Patent application no. 14/451,356 has one goal: to outrun the speed demons of Wall Street.
The 16-page document was quietly published by the U.S. Patent and Trademark Office in February. Replete with schematic drawings, the filing describes a novel way for “executing synchronized trades in multiple exchanges.” The invention consists of not only sophisticated algorithms and a host of computer servers, but atomic clocks -- precisely calibrated to vibrations of irradiated cesium atoms -- to sync orders to within a few billionths of a second.
And if it works as advertised, one of the most illustrious names in the hedge-fund business could gain exclusive U.S. rights to a weapon capable of thwarting even the most predatory of high-speed traders.
The application belongs to Renaissance Technologies, the ultra-secretive and highly profitable $32 billion firm founded by mathematician and former code breaker Jim Simons. And the lengths it’s been willing to go to build and patent its own computer-driven technology -- at a potential cost of tens of millions of dollars -- underscores just how big a threat high-frequency traders have become to the industry’s largest and savviest players.
Those HFT firms, vilified in Michael Lewis’s best-seller “Flash Boys,” have in recent years come to dominate U.S. stock trading by using supercomputers to pick off profits across dozens of electronic markets in less than a blink of an eye. Along the way, the shops have also drawn criticism from those who say they’ve gamed the system at the expense of everyone else.
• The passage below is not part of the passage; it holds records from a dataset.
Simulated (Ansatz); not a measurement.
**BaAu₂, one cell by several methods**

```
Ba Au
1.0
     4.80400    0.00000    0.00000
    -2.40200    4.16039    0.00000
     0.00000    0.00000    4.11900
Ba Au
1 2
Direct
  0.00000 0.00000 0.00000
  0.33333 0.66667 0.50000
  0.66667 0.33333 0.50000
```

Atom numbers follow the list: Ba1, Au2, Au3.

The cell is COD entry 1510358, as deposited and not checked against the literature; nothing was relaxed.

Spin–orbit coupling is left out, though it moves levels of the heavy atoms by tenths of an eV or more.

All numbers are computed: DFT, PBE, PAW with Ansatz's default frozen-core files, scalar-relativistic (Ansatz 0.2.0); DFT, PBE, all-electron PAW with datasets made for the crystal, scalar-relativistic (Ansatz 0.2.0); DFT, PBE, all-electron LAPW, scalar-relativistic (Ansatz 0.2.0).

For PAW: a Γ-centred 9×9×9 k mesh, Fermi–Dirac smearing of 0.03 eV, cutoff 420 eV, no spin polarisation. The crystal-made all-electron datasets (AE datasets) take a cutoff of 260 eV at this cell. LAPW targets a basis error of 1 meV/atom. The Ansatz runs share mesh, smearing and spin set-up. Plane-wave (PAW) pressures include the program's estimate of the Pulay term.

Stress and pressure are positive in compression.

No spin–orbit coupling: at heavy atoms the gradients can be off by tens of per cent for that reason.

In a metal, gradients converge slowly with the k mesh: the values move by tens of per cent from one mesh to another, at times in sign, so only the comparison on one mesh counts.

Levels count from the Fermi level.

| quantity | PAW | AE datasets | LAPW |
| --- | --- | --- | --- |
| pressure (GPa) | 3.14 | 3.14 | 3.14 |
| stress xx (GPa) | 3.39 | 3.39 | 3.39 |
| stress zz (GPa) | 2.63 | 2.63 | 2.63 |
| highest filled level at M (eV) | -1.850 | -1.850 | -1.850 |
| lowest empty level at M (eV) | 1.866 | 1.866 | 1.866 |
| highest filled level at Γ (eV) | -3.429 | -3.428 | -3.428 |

“Hedge funds, especially the ones with greater turnover, are focusing much more on doing their own routing,” said Larry Tabb, the founder of the Tabb Group, a research firm that specializes in capital markets. More and more, they have started to “employ high-frequency trading technologies.”
Jonathan Gasthalter, a spokesman for Renaissance, declined to comment.
There’s plenty at stake. At Renaissance’s campus in East Setauket, New York, PhDs in fields from astrophysics to number theory labor over algorithms that analyze reams of data to predict changes in prices of stocks, currencies and futures. Those calculations, which the firm uses to make hundreds of bets in what’s known as statistical arbitrage, have helped its flagship Medallion Fund generate average annual returns of 71.8 percent, before fees, from 1994 through mid-2014.
That’s more than seven times the average annual gain for the S&P 500.